This past weekend I rode a in three-day, 300 mile charity ride to raise money for the Make A Wish foundation. Thanks to Nick Z for the generous support.

There were 700 riders. As far as I could tell, my '77 Richard Sachs was the oldest bike there. I saw no more than a handful of steel bikes, almost none with fork crowns. There was an early 80's Colnago, and a mid to late 80's Diamant. Even those people who looked twice at my bike, and recognized a fine steel frame, were not familiar with Richard Sachs. "Isn't he the guy who invented the Sachs derailleurs?"

I did not see anyone else with a spare tubular tire attached to the underside of their saddle. For the record, I had one there, and another in my jersey pocket. I was tempted to wear the extra in a figure 8 over my shoulders, but that seemed too ostentatious. I have generally been lucky with sew-ups, and got no flats.

I rode with people who were generally faster than me, staying in the pack, taking a turn up front, and hoping not to embarass myself. Everyone was nice, so I couldn't have been too slow. At one point as I shifted, I said alound that I thought I could use one more gear. The guy next to me asked whether I had 8 or 9 back there. He was deeply surprised when I answered 5. The first day was hilly, and there were headwinds the second day, but the Sachs was a terrific ride, and my Brooks Pro was extremely comfortable. The Campy hubs rolled as well as anything out there. Although the recommended equipment list suggested low gears, and possibly a triple, I did it with the traditional 42/52 and 14-24. And toeclips and sneakers.

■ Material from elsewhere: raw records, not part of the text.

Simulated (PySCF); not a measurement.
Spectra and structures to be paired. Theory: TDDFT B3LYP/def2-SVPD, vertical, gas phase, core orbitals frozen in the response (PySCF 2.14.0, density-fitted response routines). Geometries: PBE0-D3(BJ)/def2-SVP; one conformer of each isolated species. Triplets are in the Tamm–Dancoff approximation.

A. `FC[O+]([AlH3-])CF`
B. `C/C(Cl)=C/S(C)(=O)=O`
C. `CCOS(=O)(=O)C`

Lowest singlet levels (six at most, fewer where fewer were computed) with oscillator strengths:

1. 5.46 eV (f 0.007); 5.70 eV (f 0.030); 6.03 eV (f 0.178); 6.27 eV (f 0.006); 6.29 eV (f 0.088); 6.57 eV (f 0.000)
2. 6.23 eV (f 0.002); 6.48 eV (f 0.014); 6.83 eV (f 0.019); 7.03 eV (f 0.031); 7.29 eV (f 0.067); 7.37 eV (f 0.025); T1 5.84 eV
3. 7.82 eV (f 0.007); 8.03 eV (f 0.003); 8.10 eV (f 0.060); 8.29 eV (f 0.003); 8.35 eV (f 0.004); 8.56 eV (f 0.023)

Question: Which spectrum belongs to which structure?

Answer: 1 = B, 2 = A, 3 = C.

I did get a few "wow you did really well for someone with such an old bike" remarks. And "think how much faster you'd be on a new bike." The other thing I heard was, "gee, your bike is really quiet."

It was striking how far out of the mainstream we have become with our old bikes. I wondered too, how much easier it would have been on a bike that was 5 pound lighter. Still, I wouldn't trade any of my old bikes, with their elegance and beauty for a newer one.